I was thinking in mass this morning about how great a parish we have in Barry's Bay - St. Hedwig's. What is it that makes a good parish? A good priest and good parishioners.
A good priest, since it is a single individual, is easier to account for. Our Fr. Christopher Shalla is the best. He is just what you want in a priest: all substance and no show. He believes the Faith and lives the Faith. That's all you really want in a priest. That's all I want in a priest - a priest who celebrates the mass like he thinks it's important, and who offers confessions like he thinks they're important. I might have ranted about parish 'programs' before. When a parish speaks about 'programs' it's a bad sign. It implies a deviation from the basics, from the essence of parish life - the sacraments. It implies that something is missing and we have to think about finding something new to 'spruce up' parish life.
A congregation who has the basics down, a life that revolves around the mass and confession, just simply does everything else in the right way. Our parish is so good for a few reasons. First of all it is because of the nucleus of traditional Polish families who have been living out their Faith in a very simple and faithful manner for over a century. The storms of revolution have not effected this parish as keenly as it has most other places, because the people were generally content with what they had. I don't want to exaggerate this place into an Ars or something, but the people here have really proven their mettle by living out what they've always known, despite 'expert' advice from elsewhere.
The next significant factor is, of course, Madonna House, 20 kms away in Combermere. We are all the children of Madonna House, and, in a way, I think (although I'm no expert) that the fact that there was already a traditional Catholic community in place probably helped Catherine Doherty found her community here. Madonna House lead so many new faithful families to the area, and they were the ones who founded Our Lady Seat of Wisdom Academy. The Academy brought additional good Catholic families - like the Kerrs! - and all our wonderful students, and turned this place into the best parish I have ever been a part of!

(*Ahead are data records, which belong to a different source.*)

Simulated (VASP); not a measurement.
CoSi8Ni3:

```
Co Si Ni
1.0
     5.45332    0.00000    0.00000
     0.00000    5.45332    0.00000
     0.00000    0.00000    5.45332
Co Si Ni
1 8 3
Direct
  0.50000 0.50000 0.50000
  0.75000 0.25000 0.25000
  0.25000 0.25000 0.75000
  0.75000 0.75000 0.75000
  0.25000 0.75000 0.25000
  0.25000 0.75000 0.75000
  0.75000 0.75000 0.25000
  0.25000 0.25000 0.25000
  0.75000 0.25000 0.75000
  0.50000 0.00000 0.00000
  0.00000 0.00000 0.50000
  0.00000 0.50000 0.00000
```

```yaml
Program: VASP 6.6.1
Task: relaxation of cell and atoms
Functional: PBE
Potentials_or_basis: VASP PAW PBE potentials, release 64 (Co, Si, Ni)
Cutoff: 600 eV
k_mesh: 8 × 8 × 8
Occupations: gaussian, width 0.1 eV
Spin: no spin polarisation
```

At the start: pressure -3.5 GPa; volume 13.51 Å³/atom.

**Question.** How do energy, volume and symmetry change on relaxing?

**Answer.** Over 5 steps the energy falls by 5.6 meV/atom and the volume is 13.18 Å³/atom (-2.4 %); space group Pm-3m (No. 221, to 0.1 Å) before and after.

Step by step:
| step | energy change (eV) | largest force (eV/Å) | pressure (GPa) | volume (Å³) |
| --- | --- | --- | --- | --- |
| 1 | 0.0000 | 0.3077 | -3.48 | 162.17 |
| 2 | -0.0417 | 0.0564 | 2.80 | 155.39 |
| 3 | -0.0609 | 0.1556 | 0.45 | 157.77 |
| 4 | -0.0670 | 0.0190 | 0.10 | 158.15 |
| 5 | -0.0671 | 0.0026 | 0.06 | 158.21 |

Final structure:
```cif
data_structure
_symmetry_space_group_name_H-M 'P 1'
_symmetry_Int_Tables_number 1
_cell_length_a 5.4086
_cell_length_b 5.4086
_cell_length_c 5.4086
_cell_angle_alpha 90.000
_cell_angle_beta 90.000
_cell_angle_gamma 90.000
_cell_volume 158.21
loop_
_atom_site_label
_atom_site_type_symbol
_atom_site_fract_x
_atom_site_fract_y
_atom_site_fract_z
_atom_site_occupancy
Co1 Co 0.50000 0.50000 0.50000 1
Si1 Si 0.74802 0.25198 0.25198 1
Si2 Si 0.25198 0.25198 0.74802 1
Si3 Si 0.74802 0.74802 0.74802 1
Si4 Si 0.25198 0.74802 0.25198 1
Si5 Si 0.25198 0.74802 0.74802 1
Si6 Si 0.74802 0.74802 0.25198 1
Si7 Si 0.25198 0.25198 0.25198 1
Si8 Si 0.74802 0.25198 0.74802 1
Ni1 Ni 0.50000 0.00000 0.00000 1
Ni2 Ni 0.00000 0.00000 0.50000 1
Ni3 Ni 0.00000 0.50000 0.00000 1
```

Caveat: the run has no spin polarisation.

I guess most people here realize how good we have it, although some, I'm sure, don't.
I often think to myself that a good sign of the parish's vitality lies in the average age of the congregation at mass. Sometimes - like at lunch masses or the 5 o'clock Monday mass for the Academy - the average age would be something around 30. Even early morning mass, where there are a great number of home-schooling children and Academy students, the average wouldn't be much higher than 40, I am guessing. This is not age-ism, but just a thought about the future. The weekday mass at most of the parishes where I have been a member, would average more likely around 60.
Perhaps one of the most peculiar things about Barry's Bay is that with a population of about 1200 it has two - yes two - operational parish churches, each with its own pastor! St. Hedwig's pulls in a collection that is literally 10 times as large as my previous (tiny) parish in Nova Scotia. The people support their church here.
The only thing we need to careful about, of course, is the human-factor. Sin is everywhere there are people. If we ever forget how good we have it here, we will start (and it happens here and there, I know) bickering about trivialities. I generally think that the liturgy is the domain of the priest alone. I never say much about it - of course, because it's so good here - but also because no two people ever agree on what is best, and I think that it's our pastor's 'best' that should prevail, not anyone else's. If I have ever spotted something in a homily that I disagree about, I leave it be. Being a pastor must be one of the most humbling of jobs, especially when it comes to homiletics - everyone is a theologian! If I am asked, I might offer my two cents, but, even then, most charitably. The details of the liturgy, where certain statues and flowers should go, all of these are so trivial compared to charity.